Monday, April 24, 2006

Other Monday bits (late edition)

  • Philadelphia's tax burden is relatively high. Business, property, wage, income... What to do?

  • The Philadelphia school system is working with the local Building/Trades Council to set up a system of apprenticeships for interested graduates. Delicate racial sensibilities appear to be involved, but it seems like the agreement would be a win for both students and unions, if the four-year training leads to new additions to the skilled trades.

  • John Baer applauds Councilwoman Blackwells' proposal to have Philadelphians vote their views on the Iraq war, because even symbolic actions made a difference.

  • The Pennsylvania legislature is considering a bill to require that translators be made available to criminal defendants in the state. The Senate passed a bill last summer, and the House is hoping to vote on theirs by this summer. Seems like a good idea, when the alternative is to hope that bystanders or family members can convey the critical information correctly...

  • Three stories concerning development questions:

    1. The Daily News notes the scarcity of information about the planned Trump condo tower on the Delaware River, and how this project might dovetail with others being discussed. Also unclear is how Rendell's recent riverfront moratium affects these plans.

    2. A second story looks at a slew of tall buildings planned for along the river. They all seem to be condos. Again, the moratorium could slow or prompt reconsideration of some of these towers.

    3. Finally, the paper's editorial page applauds the governor's moratorium, suggesting that the state should revalue its "riparian rights" to reflect the new trendiness of the area, and that the city should give some thought to how it wants its shoreline to develop, especially for the public (as opposed to corporate) good. I agree in principle, but have no sense of the degree to which the cows are already out of the barn...

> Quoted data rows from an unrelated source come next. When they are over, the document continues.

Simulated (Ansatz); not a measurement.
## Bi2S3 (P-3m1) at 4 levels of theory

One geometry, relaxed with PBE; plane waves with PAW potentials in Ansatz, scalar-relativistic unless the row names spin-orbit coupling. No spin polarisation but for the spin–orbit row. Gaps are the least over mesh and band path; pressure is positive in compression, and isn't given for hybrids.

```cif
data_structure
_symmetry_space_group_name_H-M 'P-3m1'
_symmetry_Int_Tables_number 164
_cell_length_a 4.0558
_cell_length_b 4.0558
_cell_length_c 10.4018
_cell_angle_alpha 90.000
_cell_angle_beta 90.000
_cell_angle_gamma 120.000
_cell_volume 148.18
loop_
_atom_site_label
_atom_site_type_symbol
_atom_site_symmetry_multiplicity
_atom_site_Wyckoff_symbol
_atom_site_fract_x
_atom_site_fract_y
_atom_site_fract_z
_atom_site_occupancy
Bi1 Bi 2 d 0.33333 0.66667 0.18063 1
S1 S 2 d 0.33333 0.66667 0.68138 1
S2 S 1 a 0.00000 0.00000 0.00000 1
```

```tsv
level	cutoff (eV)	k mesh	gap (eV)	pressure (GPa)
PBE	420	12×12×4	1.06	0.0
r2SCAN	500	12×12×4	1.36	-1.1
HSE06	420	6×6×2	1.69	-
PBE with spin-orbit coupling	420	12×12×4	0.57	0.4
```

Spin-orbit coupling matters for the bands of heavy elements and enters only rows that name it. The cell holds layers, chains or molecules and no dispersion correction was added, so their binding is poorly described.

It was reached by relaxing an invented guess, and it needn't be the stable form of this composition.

Anonymous Anonymous said...

What to do about high taxes?

Cut 'em!

I know we live in a country and political environment when the ruling party at the federal level yells TAX CUTS, TAX CUTS as a solution to any problem. And they are wrong in almost every case.

But Philadelphia's situation is one where reducing taxes will attract businesses and citizens we are currently losing to proximate suburbs, ultimately maintaining or increasing revenue for public services.

To see so many progressives offer knee-jerk reactions to the mere notion of reducing taxes in Philadelphia is a source of ongoing heartache for me.

The main quality we should look for from elected officials is effective problem-solving. Instead, we typically get ideology (at the national level) or nepotism and opportunism (at the local level). Being blindly opposed to change or differing viewpoints is one of the greatest shortcomings of our national government. Sadly, the local community of young, self-dubbed "progressive" bloggers too often shares this characteristic - just in the opposite direction.

9:03 AM  
Blogger ACM said...

Perhaps you could indicate to me where in "what to do?" you find such an objectionable recommended program of knee-jerk whatever.

In the short term, you can't just cut all taxes without a plan for what other revenues will come in (now, not in ten years) and/or what expenditures can be cut as well. There are jobs and services, from roads to police, depending on the current budget, and just pulling the plug from the drain doesn't leave you with a functioning municipality (while you wait for all those businesses and yuppies to come racing in)...

I mean, I'll take "big vision without substance" for $400, Alex...

9:28 AM  
Anonymous Anonymous said...

You're right - we can't have dramatic tax cuts right away. But we can have a long-term, let's say 10 year, plan that sets goals and assesses where we stand at regular intervals.

I believe we can scrap the BPT for a different tax on businesses and get the wage tax down to 3%. It may take us 10 years to get there, but that's where vision and disciplined management and leadership come in - something that's all too lacking in our City Hall and Council chambers.

10:18 AM  
Anonymous Anonymous said...

A major dissapointment for me is Mayor Street and his refusal to implement more significant tax cuts. He continues to block City Council's efforts to cut the BPT and wage taxes.

Will there ever be a better opportunity for Philadelphia to cut taxes? We are in the middle of a real estate boom, the state is about to commit gaming revenues to lower the wage tax, and we are finally about to move to full valuation property assessments.

I understand that taxes are necessary to provide city services. But Mayor Street is missing out on an excellent opportunity to finally move to a more equitable tax balance in Philadelphia, one that does not punish workers or businesses or anyone else disproportionately.